The 2018 Apple iPad Pro (11-Inch) Review: Doubling Down On Performanceby Brett Howse & Andrei Frumusanu on December 4, 2018 10:00 AM EST
Powering iPad Pro: A12X
Section by Andrei Frumusanu
Apple’s new A12X SoC continues the tradition of representing an up-scaled version of the newest generation phone SoCs, in this case the A12. We’ve covered the A12 extensively in our review of the iPhone XS and XS Max, including more extensive coverage of the microarchitectural characteristics of Apple’s newest generation Vortex and Tempest cores.
The A12X, microarchitecturally, looks to be largely sharing the same generation IP blocks as the A12, with the only big difference being that the number of units has been increased in all major aspects of the SoC. Apple now for the first time employs a total of 8 CPU cores on the A12X, and compared to the A12, the figure was achieved by doubling the amount of the big Vortex cores from a dual-core to a quad-core setup. On the GPU side of things, we’ve seen the core count increase from 4 cores in the A12 to a 7-core setup in the A12X. Most important for GPU performance though – and a key aspect of the A-X series from Apple – is that the company has doubled the memory interface width 64-bit wide to 128-bit.
In terms of CPU frequencies, Apple largely follows the same scaling pattern as on the A12, with the only difference being that there’s of course two more big cores at play. Here the A12X can support up to 8 total threads without having to resort to time-slicing their processing times.
|Maximum Frequency vs Loaded Threads
Per-Core Maximum MHz
On a single CPU core, the A12X clocks up to an identical 2500MHz as the A12. The similarities continue with two active big cores where the peak frequency is limited to 2380MHz. Finally, when three or four Vortex cores are active, the peak frequency on the A12X is limited to 2325MHz. The small Tempest cores see an identical frequency scaling as on the A12, with one core clocking up to 1587MHz, two to three cores at 1562MHz and finally 1538MHz when all four cores are active.

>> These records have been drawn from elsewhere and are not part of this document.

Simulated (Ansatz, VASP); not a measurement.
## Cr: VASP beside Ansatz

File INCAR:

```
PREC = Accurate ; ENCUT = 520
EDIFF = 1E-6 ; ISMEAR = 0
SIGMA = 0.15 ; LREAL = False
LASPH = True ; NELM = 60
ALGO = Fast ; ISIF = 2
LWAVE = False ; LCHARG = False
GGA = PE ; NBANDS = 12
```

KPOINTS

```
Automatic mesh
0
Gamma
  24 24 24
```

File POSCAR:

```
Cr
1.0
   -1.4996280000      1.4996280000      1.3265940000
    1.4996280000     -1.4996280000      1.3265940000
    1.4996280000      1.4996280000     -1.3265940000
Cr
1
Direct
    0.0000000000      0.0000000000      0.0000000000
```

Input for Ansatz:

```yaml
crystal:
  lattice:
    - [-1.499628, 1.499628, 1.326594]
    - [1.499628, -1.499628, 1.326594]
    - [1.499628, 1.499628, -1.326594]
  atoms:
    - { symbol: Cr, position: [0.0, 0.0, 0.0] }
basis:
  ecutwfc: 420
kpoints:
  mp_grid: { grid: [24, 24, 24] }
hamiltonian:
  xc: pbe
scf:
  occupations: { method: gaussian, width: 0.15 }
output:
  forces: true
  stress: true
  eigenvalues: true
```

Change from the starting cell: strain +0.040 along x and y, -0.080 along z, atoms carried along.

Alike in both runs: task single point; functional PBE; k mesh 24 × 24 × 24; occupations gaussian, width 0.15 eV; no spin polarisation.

Another way of scaling performance of a SoC is not only increasing the amount of computation blocks, but also changing aspects such as the amount of cache available to the various blocks. Let’s see if the A12X differs from the A12 in this regard:
Analysing the memory latency behaviour of the A12X and comparing it to the A12, it looks like Apple hasn’t really changed the cache configuration. The L1 caches are still at 128KB – but that was something to be expected. What is more interesting, is it seems the L2 cache also has an identical size to the A12.
The A12 L2 cache was quite unique in its behaviour in that it seemingly is of 8MB of physical size on the SoC die, however there looked to be a sort of logical partitioning in a way that a single core only has access to 6MB at fast access latencies. Furthermore in the latency graph we also see the separation of the L2 cache into two banks, with the second half of the 6MB region being slightly slower for full random access patterns.
Overall there’s a bit of a conundrum here, as we can’t really reach an accurate conclusion: Has Apple maintained the L2 cache at 8MB, or do we simply not see more of it because of a continuation of this logical partitioning? While we don’t have access to a die shot of the A12X to confirm this, I still think this is simply a case of Apple maintaining 8MB of L2 and sharing it among the four Vortex cores.
One of the A12’s big improvements was the new system level cache coming in at 8MB and employing a new microarchitecture. It looks like this part of the memory cache hierarchy has also remained unchanged as we just see minor differences in the latency behaviour past 8MB (Past the L2).
We’ve extensively covered the SPEC2006 performance of the A12 in our review of the iPhone XS/XS Max and analysed the microarchitectural characteristics of the new Vortex CPU as observed in the performance results of the various SPEC workloads.
We continue the same exercise on the A12X: In general we shouldn’t expect too big variations here from the iPhone results, with the only big difference between the two SoCs being the increased memory bandwidth available to the A12X.
In SPECin2006, the A12X’s performance is pretty much in line with the A12, with the scores being pretty much within the margin of error, although the A12X ends up a percentage point or two faster than the A12 in some benchmarks.
The big outlier here is 462.libquantum: The benchmark workload here is characterised as heavily vectorised and extremely memory bandwidth intensive. Here the 21% increase could very well be attributed to the doubled memory bandwidth available to the A12X.
In SPECfp2006, a more significant amount of workloads are characterised by their memory and latency intensive nature. Here, the advantages of the A12X are more visible as we’re seeing an average 7% increase, ranging from 3% as the lowest increase in 444.namd up to more significant 14 and 12% increases in 433.milc and 470.lbm.
The overall SPEC2006 scores for the A12X are 45.95 in SPECint2006 and 58.78 in the C/C++ workloads of SPECfp2006 – representing 2% and 7% increases over the A12.
For the sake of comparison against the various existing mobile SoCs, here’s again a large graph overview comparison containing all relevant recent Arm microarchitectures.
Unfortunately for this review we weren’t able to probe the power and efficiency of the A12X – however I’m expecting figures not all too different to what we’ve published on the A12, meaning single-core active system power should be in the 3.6-4.3W range. Naturally this should be a bit higher on the A12X due to the doubled memory controller interfaces.
Overall, the A12X is a beast of a SoC and very much follows the performance of the A12. The CPU on the A12X seems pretty much the same as on the A12 – with slight performance increases in workloads that more heavily stress the memory subsystem, here the doubled memory bandwidth helps the A12X to rise above the A12.